As for toys, it would have been nice to get a pedal car with a real steering wheel, or a bike. Because of the Depression, though, only Bill Finlay's family could afford to give him a bike (second-hand for $15). I did have a scooter at one time (it was L-shaped: a wheel at each end of a horizontal footstand, and a steering hand-grip atop the vertical support). I also built myself a skate-mobile: the same principle, but made of 2x4s and an apple or orange box. The rest of us could only expect roller skates. Union Hardware skates cost about $1.95, Chicago skates about $2.95. Occasionally we would rent bikes for 10 cents an hour (balloon-tired bikes were 15 cents) from a little bike shop at N. 45th and Woodlawn. We liked to ride around Green Lake, usually twice in an hour, or three times if we pushed it.

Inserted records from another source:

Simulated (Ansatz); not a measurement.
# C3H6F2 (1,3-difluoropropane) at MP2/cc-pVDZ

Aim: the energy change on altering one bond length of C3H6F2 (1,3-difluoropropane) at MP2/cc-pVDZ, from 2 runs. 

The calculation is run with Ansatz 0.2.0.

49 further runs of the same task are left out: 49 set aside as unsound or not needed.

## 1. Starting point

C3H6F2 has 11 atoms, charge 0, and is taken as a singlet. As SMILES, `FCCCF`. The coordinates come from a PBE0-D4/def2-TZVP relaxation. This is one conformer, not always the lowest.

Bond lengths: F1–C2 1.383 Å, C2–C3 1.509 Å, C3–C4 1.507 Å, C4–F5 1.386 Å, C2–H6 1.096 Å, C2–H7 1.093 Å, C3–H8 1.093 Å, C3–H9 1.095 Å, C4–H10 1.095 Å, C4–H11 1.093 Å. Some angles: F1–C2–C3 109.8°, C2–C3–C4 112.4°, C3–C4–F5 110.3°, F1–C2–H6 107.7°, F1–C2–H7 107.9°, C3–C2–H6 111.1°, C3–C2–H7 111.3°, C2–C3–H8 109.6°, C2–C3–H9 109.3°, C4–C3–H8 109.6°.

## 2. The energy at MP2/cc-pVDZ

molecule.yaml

My nickname was Stanley Steamer, the name of an early automobile that ran on steam. I recall one day a Stanley Steamer parked near our house while the driver attended a funeral at the block-away Whitman Memorial Church (later known as Central Presbyterian, and now Wallingford Presbyterian) at N. 42nd and Ashworth. After everyone else left it took the driver awhile to get started because he had to build a fire with kindling wood under his boiler to get some steam up.

And as for heroes we had two, both connected with airplanes: Charles Lindbergh our national hero (I was 9 when he crossed the Atlantic); and Eddy Hubbard, locally, who flew the mail up to Canada. If we heard an airplane fly by, of which there were very few, we would run outside and shout: "There goes Eddy Hubbard!"

(Continued next issue)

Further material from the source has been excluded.